Back to Active Questions

Active Questions

I am jealous of my boyfriend's success.
Dating / 3:58 PM - Saturday March 23, 2013

i am jealous of my boyfriend's success.

i just admit to myself that the real reason why i am angry is because i am very jealous of him. i am proud of him but still jealous. We are both creative ppl and his career is taking off and i am stuck behind a desk. now he is traveling, doing shoots... i was the one doing that when we met, but now, i have no life and no money and i am green in the face. he doesnt know that i am jealous and i shouldn't be, and i pick fights because i am mad at myself. I want him to succeed but just not so far out my league... is this normal?

- Asked by Female, 29-35

Read more about the Rating System


No. He deserves not to have a bitch around.

- Response by A Thinker, Female, 29-35

Rating Received:


No - cut it out! You're not supposed to be competing with your mate..the 2 of you are a team who compete against others. See how that works?

- Response by jillopo, An Alternative Girl, Female, 29-35, Other Profession

Rating Received:


It's common. This was the top reason why couples with the same career usually didn't end well. They compete with one another. The woman in the relationship feel the way you do but it's worse for the men when the female is more sucessful than him. Because men are the providers. Have you heard of the Oscar curse? All the female actresses who won oscars soon divorced, it was so common they called it the oscar curse. Their husbands are actors too. When you're in the same career, it almost never works out. So, how you are feeling is very common. Just keep in mind that your relationship most likely won't work out long-term.

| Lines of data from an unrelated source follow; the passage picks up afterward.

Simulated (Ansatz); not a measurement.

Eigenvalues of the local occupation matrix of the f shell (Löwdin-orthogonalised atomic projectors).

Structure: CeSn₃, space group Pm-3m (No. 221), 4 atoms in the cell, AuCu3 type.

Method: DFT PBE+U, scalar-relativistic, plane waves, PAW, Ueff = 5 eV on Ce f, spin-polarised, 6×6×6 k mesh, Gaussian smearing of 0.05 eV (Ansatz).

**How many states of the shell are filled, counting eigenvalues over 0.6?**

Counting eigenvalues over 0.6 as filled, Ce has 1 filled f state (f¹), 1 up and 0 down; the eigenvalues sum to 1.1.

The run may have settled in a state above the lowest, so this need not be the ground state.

- Response by An Alternative Girl, Female, Who Cares?

Rating Received:


You were traveling and doing shoots when you met him, why aren't you still doing that? Can you get back into doing it? I wouldn't want to compete or be jealous, but I would certainly want to be doing what I was when I met him.
If you can, go for it.
I hope you just didn't 'give up that part of your life' for him and are now feeling bad about it. I wish you luck and success!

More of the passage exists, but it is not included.